American anthropologist T.M. Luhrmann's whole career has been about trying to refine the notion of "belief." In her studies of British Wiccans, American evangelicals, and others, she has shown that people's statements about what they "believe" vary dramatically from day to day and situation to situation. What is core to religion, in her view, is experience, and belief is often secondary or even irrelevent to religion.
For as long as it has existed, anthropology has been partly about describing other societies and partly about critiquing the anthropologist's own society. Consider Tacitus using the supposed marital fidelity of German tribesmen to attack the morals of Rome, or Margaret Meade using Samoan practices to question the sexual repression of the early twentieth-century west. In this fascinating essay, Luhrmann asks how that works when it comes to religion. We often see anthropologists praising the child-rearing practices of those they study with the idea that westerners should copy them, but not so much when it comes to religion. Published anthropological studies almost all take a view that might be called methodological atheism, that is, one simply does not get into whether religious beliefs are true or false, or good or bad.
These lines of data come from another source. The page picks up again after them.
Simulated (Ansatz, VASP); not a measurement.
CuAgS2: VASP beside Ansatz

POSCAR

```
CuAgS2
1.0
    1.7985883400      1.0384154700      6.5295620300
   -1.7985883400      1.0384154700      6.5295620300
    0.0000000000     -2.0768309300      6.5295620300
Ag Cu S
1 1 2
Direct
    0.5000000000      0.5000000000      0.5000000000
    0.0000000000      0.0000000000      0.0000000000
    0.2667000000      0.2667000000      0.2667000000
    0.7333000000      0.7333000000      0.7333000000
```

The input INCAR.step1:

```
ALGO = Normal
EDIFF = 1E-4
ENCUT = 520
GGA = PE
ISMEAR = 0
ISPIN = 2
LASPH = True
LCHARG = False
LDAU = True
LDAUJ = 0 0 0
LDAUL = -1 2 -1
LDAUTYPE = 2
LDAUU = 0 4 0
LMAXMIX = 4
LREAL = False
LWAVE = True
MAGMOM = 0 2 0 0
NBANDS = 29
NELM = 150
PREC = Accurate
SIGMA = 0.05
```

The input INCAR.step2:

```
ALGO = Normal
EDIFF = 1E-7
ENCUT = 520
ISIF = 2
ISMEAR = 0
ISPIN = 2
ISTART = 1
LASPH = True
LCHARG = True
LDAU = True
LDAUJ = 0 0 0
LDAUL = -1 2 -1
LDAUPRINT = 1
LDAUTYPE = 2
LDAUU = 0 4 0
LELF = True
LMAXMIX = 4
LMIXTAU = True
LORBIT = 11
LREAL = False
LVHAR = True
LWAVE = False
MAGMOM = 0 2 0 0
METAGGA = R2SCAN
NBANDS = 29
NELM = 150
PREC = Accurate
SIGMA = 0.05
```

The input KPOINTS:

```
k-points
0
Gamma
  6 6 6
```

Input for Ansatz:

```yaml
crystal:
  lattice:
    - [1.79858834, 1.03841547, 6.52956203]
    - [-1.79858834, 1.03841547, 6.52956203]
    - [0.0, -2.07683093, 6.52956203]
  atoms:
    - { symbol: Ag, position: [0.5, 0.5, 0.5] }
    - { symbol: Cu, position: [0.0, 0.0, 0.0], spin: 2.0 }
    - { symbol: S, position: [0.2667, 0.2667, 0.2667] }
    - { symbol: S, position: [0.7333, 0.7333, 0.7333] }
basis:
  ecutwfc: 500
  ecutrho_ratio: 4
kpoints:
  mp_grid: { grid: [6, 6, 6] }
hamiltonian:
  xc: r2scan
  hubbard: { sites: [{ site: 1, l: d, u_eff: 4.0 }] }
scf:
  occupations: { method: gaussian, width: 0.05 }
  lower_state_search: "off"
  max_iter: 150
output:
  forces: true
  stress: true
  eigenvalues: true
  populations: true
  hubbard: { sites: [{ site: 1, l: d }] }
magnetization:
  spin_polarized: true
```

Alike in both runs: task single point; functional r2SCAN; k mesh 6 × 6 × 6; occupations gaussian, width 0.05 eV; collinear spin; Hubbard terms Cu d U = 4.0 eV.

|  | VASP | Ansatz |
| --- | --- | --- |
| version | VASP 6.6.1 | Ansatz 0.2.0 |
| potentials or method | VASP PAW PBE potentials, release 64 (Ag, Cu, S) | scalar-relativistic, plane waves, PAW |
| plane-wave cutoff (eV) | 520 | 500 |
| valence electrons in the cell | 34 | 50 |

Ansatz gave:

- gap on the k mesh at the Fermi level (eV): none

Yet god is the most radically other of radical otherness. One might think that exploring this otherness might be the greatest challenge any anthropologist could bring to the everyday expectations of the world back home. Why have we not done so?
A group of anthropologists sometimes called "ontological" have indeed done this to some extent:
The ontological turn might seem to be the place anthropologists have risen to this challenge of confronting radical otherness. The early ontological writings certainly seemed as if they would. Eduardo Viveiros de Castro, Morten Pederson, and Martin Holbraad wrote fiery texts about the ways that most anthropologists examined the belief commitments of people like those in Amazonia, Cuba, and Siberia. These ontologists argued that most anthropologists treated such beliefs with scorn.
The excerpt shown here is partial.